R.W. Boyle  1883-1955
Father of Untrasonic Research

Robert William Boyle, a native of Carbonear, Newfoundland, is one of the truly unsung figures in Canadian scientific history.

Boyle was both an influential force in the development of modern physics methods within this country and one of the foremost researchers on radioactivity and ultrasonics in the first half of the twentieth century.
 

Robert Boyle’s mentor was Lord Rutherford, considered the greatest experimental physicist of the 20th century. Both Rutherford and Boyle were at McGill together, teacher and student respectively. Rutherford left for the University of Manchester in 1907. Following completion of his Ph.D. at McGill in 1909, the same year Rutherford won the Nobel Prize for Chemistry, Boyle rejoined his mentor at Manchester. Upon completion of his post-graduate studies there, Boyle accepted a position as the first head of the Department of Physics at the University of Alberta. There he began a lifelong career in ultrasonic research.

But even more significantly, he can be remembered as one of the fathers of “Sonar” (Sound Navigation and Ranging) discovered during World War I. Sonar became a crucial British antisubmarine tracking defence during World War II and is now a standard feature on virtually all commercial fishing boats (to locate schools of fish and underwater obstacles).

Boyle’s academic career would foreshadow his greatness as a researcher. While in undergraduate studies at McGill University in Montreal, he qualified for several awards (including the British Association Medal) and it was there that he first came under the wing of Sir Earnest Rutherford, the world’s most prominent experimental physicist at the time, whose research on radioactivity won him the Nobel Prize for Physics in 1908. Boyle’s important work on the properties of radium can be found in Rutherford’s “Radioactivity,” and for these efforts he was granted McGill’s first Ph.D. in 1909.

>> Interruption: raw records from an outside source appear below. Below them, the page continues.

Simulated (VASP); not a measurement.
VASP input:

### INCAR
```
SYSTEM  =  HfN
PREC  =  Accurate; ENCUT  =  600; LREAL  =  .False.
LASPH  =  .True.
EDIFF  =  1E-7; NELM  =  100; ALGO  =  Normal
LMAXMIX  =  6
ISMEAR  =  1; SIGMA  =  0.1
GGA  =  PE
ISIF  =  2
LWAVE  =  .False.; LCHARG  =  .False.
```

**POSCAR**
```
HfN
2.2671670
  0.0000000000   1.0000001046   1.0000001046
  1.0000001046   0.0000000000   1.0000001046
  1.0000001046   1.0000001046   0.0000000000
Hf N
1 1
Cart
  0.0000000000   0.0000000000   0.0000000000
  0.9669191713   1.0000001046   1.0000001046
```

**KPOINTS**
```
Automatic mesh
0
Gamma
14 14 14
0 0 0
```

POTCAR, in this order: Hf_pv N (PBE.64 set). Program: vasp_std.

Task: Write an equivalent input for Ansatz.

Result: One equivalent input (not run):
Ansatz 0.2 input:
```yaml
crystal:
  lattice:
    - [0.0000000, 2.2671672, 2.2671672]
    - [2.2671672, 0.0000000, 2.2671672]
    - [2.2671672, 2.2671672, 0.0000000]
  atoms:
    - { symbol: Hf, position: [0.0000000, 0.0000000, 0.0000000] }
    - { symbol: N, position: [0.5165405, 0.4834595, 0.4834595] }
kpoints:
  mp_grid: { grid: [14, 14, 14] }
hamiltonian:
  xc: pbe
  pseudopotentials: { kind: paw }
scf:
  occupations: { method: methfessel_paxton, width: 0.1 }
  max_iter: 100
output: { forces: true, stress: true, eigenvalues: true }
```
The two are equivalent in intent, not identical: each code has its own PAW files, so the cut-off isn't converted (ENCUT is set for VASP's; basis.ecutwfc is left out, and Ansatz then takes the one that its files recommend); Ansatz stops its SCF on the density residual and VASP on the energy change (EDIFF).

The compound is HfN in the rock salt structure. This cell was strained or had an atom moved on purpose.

That same year he followed Rutherford to Manchester University to undertake further research on radioactivity alongside several other notable young graduates including H.C. Mosley and Niles Bohr, the latter winning the Nobel Prize for Physics in 1923. In 1912 Boyle returned to Canada accepting, a position as the first head of the department of physics at the University of Alberta where he began his ground-breaking research on ultrasonics.

However with the outbreak of World War I, Boyle joined the staff of Britain’s Board of Invention and Research, working for the Royal Navy at Parkeston Quay. In 1916 he was placed in charge of top secret research on “asdics” (the code name for Sonar) – submarine detection by the “echo method” using high frequency sound waves. By the end of 1918, Boyle’s research team was obtaining ranges of 1400 yards with good bearing and the Royal Navy was ready to try out this new technology – which would later prove invaluable against German U-Boats.

This breakthrough was achieved without the benefit of modern electronics.

After the war, Boyle returned to the University of Alberta where he continued his research on ultrasonics (with his contributions cited in both the Dictionary of Applied Physics and Encyclopedia Britannica). He was appointed Dean of the Faculty of Science in 1921 and became a member of the Alberta Council of Scientific and Industrial Research, positions that were instrumental in establishing western Canada as a presence for original scientific investigation.

In 1929 Boyle accepted another challenge, becoming Director of the National Research Council Laboratories’ new Division of Physics and Electrical Engineering in Ottawa – a post he held until his retirement in 1948. Over the course of those 19 years, his division contributed major innovations in radar and related devices to the Allied war effort, helped to build up Canadian industry, and took root as a world-class scientific laboratory.

A garrulous bachelor known to friends as “Billy,” Boyle was an avid fisherman and world traveller. He died suddenly in London, England, at the age of 71 with a long list of achievements to his name.

He was elected to The Royal Society of Canada in 1921 (serving as president of Section III in 1924-25), was awarded an LL.D. by the University of Alberta in 1933, was a member of the Engineering Institute of Canada and Chairman of the Imperial Oil Fellowship Selection Committee (1946-49), and sat on the advisory board of the Royal Military College (1927-38). Well-known and esteemed in international circles, he was a much respected Fellow of the American Physical Society and the Acoustical Society of America.

And while his name is conspicuously absent from the nation’s annals, in 1940 Boyle joined the company of such celebrated Canadian scientists as Sir Frederick Banting, Dr. Wilder Penfield, and Michael Smith, Ph.D. as a recipient of the esteemed Flavelle Medal from the Royal Society of Canada (RSC). In handing down its annual award for Science, the RSC acknowledged Boyle’s research on submarine detection during the latter part of World War I (specifically the development of asdics) “which led to results of great value during World War II and is cited as an important scientific contribution to the techniques of anti-submarine warfare and national defence.”